A photographer got married at a venue they loved. Full access to the grounds. Gardens in every direction. Multiple backdrops for portraits. They shot wherever they wanted, whenever they wanted. It was perfect.
Eight years later, they returned to the same venue -- this time as a hired photographer shooting someone else's wedding. The venue pointed them to a 25-foot square of grass. That was the designated photo area. The gardens they'd roamed freely on their own wedding day? Completely off-limits.
"Are you kidding me?" They weren't. The couple had no idea this would happen. They'd toured the venue, seen the grounds, imagined their portraits in those same gardens. Nobody mentioned that vendor access and couple access were two different things.

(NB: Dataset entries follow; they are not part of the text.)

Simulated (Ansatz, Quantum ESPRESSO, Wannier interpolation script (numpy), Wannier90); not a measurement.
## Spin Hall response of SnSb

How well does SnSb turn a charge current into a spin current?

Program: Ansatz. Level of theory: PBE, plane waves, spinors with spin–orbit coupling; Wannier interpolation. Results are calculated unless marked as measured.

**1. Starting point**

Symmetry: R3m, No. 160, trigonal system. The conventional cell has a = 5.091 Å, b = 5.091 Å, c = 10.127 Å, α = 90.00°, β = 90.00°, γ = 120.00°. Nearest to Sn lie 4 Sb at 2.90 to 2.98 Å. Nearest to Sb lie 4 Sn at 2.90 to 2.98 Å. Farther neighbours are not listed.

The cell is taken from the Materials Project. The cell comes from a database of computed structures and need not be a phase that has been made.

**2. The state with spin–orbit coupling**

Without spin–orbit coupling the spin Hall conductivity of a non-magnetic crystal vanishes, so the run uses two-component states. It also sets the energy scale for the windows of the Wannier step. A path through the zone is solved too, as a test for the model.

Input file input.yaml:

Roughly two-thirds of weddings now happen at outdoor venues -- gardens, barns, estates, lakefronts. The appeal is obvious. Natural beauty photographs well, guests love being outside, and the photos look nothing like a hotel ballroom.
But many of these beautiful outdoor venues run multiple events on the same day. Two weddings. Sometimes three. The venue spaces out start times, assigns different areas of the property to different parties, and enforces one strict rule: brides don't cross paths.
That sounds thoughtful. In practice, it means your photographer might be locked out of the best locations on the property because another wedding has priority. The rolling lawn you fell in love with during the tour? Currently occupied by wedding number two's ceremony. The garden arbor in every marketing photo? Unavailable until 4pm, and your ceremony starts at 3.
The venue isn't hiding this information maliciously. They're running a business, and multiple events per day is how the economics work. But the disconnect between what couples see during a Tuesday afternoon tour and what actually happens on a packed Saturday is significant.
When a photographer's access gets restricted, the impact cascades through your entire wedding gallery. Fewer backdrop options means less variety. Cramped shooting areas mean more similar-looking shots. Time restrictions mean rushing through portraits that should feel relaxed.
This is especially frustrating because couples choose outdoor venues largely for the photo opportunities. You're paying a premium for that garden, that view, that landscape. If your photographer can't access it, the premium doesn't shrink -- only the results do.
Before you sign with any venue, ask one question in writing: "Will my photographer have full access to all grounds on my wedding day, even if other events are happening simultaneously?"
Get the answer in writing too. Not a verbal "oh, of course" during the tour. In the contract. Specify which areas your photographer can use, during which time windows, and whether any other events could limit access.
If you're a vendor, build this into your process. Your contract should include clauses about venue access expectations. If a venue restricts your shooting area after the couple has signed, that's a problem you want documented -- not discovered on the wedding day.
Experienced photographers know which venues play nice and which ones don't. If you're shopping for a venue and your photographer hesitates when you mention a name, pay attention. That hesitation is worth more than any review. 73% of couples rely on reviews when choosing vendors, but reviews rarely mention the photographer getting corralled into a corner.
The venue sold you the whole property. Make sure your contract delivers it.